It proved to be one of Buoniconti’s most daunting challenges and included establishing the Miami Project to Cure Paralysis. Though still in a wheelchair, Marc is now president of the Project, which since its foundation has raised half a billion dollars for research into paralysis and has treated thousands of those afflicted.
True to the film’s title, Nick Buoniconti has lived many lives, both triumphant and tragic, and in so doing has touched the lives of countless others.
“The Many Lives of Nick Buoniconti” is available on demand at HBO GO.
Looking back at D.A. Pennebaker
In a career spanning six decades, D. A. Pennebaker, who died Aug. 1, at 94, made some of cinema’s most brilliant, incisive, and influential documentaries.
“The War Room” (1993), co-directed by his partner and wife, Chris Hegedus, penetrates the inner circle of Bill Clinton’s 1992 presidential campaign and remains unequaled as the consummate political documentary. The more obscure “Rockaby” (1983), also co-directed with Hegedus, follows the collaboration between Alan Schneider and Billie Whitelaw on a production of Samuel Beckett’s short play of the title. It provides profound insight into the art of directing, acting, and the dark and eloquent vision of the author.

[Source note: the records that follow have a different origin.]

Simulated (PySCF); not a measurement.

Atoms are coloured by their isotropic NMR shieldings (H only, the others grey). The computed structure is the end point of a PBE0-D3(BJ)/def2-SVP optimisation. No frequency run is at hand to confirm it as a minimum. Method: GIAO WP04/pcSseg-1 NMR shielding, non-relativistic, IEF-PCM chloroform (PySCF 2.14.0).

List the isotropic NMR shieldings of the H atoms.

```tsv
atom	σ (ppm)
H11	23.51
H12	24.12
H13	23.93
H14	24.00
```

But Pennebaker excelled especially at music documentaries. “Monterey Pop” (1968) rivals the Maysles brothers’ “Gimme Shelter” (1970) as the quintessential portrait of the music, culture, and spirit of the 1960s. When he first was asked to make his masterpiece, “Bob Dylan: Dont Look Back” (1967), about the enigmatic 23-year-old genius’s 1965 tour of England, Pennebaker had never heard of his subject or listened to his music. But neither before nor since has anyone gotten as close to the soul of the future Nobel Prize winner. And in “Ziggy Stardust and the Spiders From Mars”(1973) Pennebaker captures the elusive David Bowie at the concert in which the rock star, who died in 2016 at 69, “killed off” the title guise only to rise again later as yet another persona.
Cinema has lost another giant with the passing of D.A. Pennebaker, who showed us the way he saw the world and in so doing changed the way the world was seen.
An instructive complement to Don Argott and Sheena M. Joyce’s “Framing John DeLorean” (2019), about another celebrated if less scrupulous automobile designer, Helena Coan’s documentary “Chasing Perfect” offers a close-up look at Frank Stephenson, who in his 33-year career has dreamed up vehicles ranging from the Mini Cooper to the Ferrari F430. In genial but intense interviews Stephenson explains how his ideas are often derived from nature, drawing inspiration from sailfish for the McLaren P1 and from female anatomy for the Mini. Fittingly for a car designer, he is driven — by ambition and obsessive perfectionism, instilled in him by the spartan discipline of a beloved but unsparing father. Pushing 60, he’s slowed down, gotten married, and taken up a new project — applying the physiology of hammerhead sharks to self-flying passenger aircraft, a revolutionary new concept in transportation.
“Chasing Perfect” is available on all major VOD platforms, courtesy of 1091 Media.
Go to radi.al/ChasingPerfect.
Don’t stop thinking about ‘Tomorrow’
Though the documentary style in Laura Nix’s “Inventing Tomorrow” may be conventional, the four projects undertaken by teenage scientists from around the world that she follows are not. They are as finalists in the annual Intel International Science and Engineering Fair (ISEF) for high school students, and each has tackled a local environmental crisis in hopes of finding a solution that might have worldwide applications. They come from Hawaii, Mexico, India, and Indonesia and they have applied their skills, energy, and idealism to figuring out ways to detoxify soil, air, and water poisoned by greed and indifference. Though the film takes on some of the competitive excitement of similar documentaries, such as “Spellbound” (2002), it also instills confidence in a new generation and hope for a better future in these dark times.
“Inventing Tomorrow” can be seen on www.pbs.org/pov until Aug. 12.